Of all types of patent searches, the prior art search is the one that is crucial before filing a priority patent application. This is necessary to evaluate the chances that the patent for the claimed invention/utility model will be granted. To this end, our patent attorney can perform a preliminary search aimed at discovering relevant prior art and assessing whether or not the solution at issue will meet patentability criteria.
Do Russian and Eurasian patent procedures include a provision for deferred examination?
Patent examination in Rospatent can be initiated within 36 months from the date of filing the patent application (for PCT national phase applications – from the international filing date).

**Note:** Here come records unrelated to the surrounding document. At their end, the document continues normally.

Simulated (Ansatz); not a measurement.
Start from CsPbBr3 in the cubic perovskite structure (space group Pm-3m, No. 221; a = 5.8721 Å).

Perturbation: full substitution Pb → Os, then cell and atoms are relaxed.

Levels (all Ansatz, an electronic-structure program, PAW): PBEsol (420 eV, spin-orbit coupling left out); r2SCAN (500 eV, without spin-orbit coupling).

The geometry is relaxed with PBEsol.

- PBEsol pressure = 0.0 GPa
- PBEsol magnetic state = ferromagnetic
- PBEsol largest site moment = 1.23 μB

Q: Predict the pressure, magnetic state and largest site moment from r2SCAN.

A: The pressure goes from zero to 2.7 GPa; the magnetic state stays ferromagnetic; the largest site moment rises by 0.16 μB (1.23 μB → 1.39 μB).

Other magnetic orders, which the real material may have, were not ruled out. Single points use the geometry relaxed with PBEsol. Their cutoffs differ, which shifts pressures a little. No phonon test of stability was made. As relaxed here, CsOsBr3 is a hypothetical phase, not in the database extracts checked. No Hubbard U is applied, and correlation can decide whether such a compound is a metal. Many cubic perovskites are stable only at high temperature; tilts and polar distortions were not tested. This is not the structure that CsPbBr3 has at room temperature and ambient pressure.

In EAPO, the examination request can be filed within 6 months starting from the publication of the application (the publication takes place in 18 months calculated from the filing of the application or from the priority date if a priority has been claimed); however, this deferral does not apply to Eurasian PCT regional phase applications for which the examination request should be filed simultaneously with filing the patent application.
How is it possible to speed up prosecution of patent applications in Russia?
One of the ways to accelerate patent prosecution in Russia is the Patent Prosecution Highway (PPH). Currently, the Russian Patent and Trademark Office (RUPTO) has pilot PPH programs with the European Patent Office and the Patent Offices of Japan, US, Korea, Finland, Spain, Denmark, China and Portugal. According to the signed agreements, RUPTO’s patent examiners will take into consideration PCT and national/regional work products. Filing the PPH request, the client may count on receiving fewer office actions and consequently decreasing the term of prosecution.
Another way is the RUPTO’s paid service allowing the applicant to receive the search report within 10 working days. The search results allow decreasing to two months the term of issuing the first office action or the decision of grant. The official tariff charged for this service amounts to 94,400 RUR.
How can I transfer the Russian part of an international patent application (PCT) and of a Eurasian patent (application)?
The Russian part of a PCT application (as any Russian patent or patent application) can be transferred/assigned to another party on the base of an agreement between the parties (the recordation of the transfer of rights under a Russian patent takes about two months within the RUPTO plus preparation work).
A transfer/assignment of a Eurasian patent (patent application) can only take place with regard to all the contracting states (Armenia, Azerbaijan, Belarus, Kazakhstan, Kyrgyzstan, Russia, Tajikistan, Turkmenistan). Therefore, if the patent holder intends to transfer their patent rights with regard to Russia only, they will be unable to do so as long as the Eurasian patent is maintained in force in other countries. (And even if the patent holder has recently stopped paying annuities for some countries, the 3-year reinstatement right would be transferred together with the Eurasian patent).
What is the time limit for entering the Eurasian regional phase? Can this term be reinstated?
The time limit for entering the regional phase before the Eurasian Patent Office is 31 months from the priority date or the earliest priority date of several claimed priorities; if no priority is claimed, the time limit is 31 months from the filing date of the international application. The said time limits can be reinstated within 12 months on the applicant’s request in case the Patent office acknowledges the validity of the reason for the delay. The official fee for the reinstatement amounts to 25,000 RUR.
For most disputes related to patent invalidation/trademark cancellation, the venue is determined directly by Russian law. It is either the Federal executive authority in the sphere of intellectual property (Rospatent, the Chamber for Patent Disputes) or the Court for Intellectual Property Rights. For the remaining invalidation/cancellation actions (a few rare types of cases) the venue is defined according to general rules depending on the defendant's address.
At the same time, in infringement lawsuits, forum shopping is possible when the claimant can name multiple persons as co-defendants (e.g. manufacturer/importer, wholesalers, and retailers). In such cases, the claimant has the option to choose with which territorial court to file their action.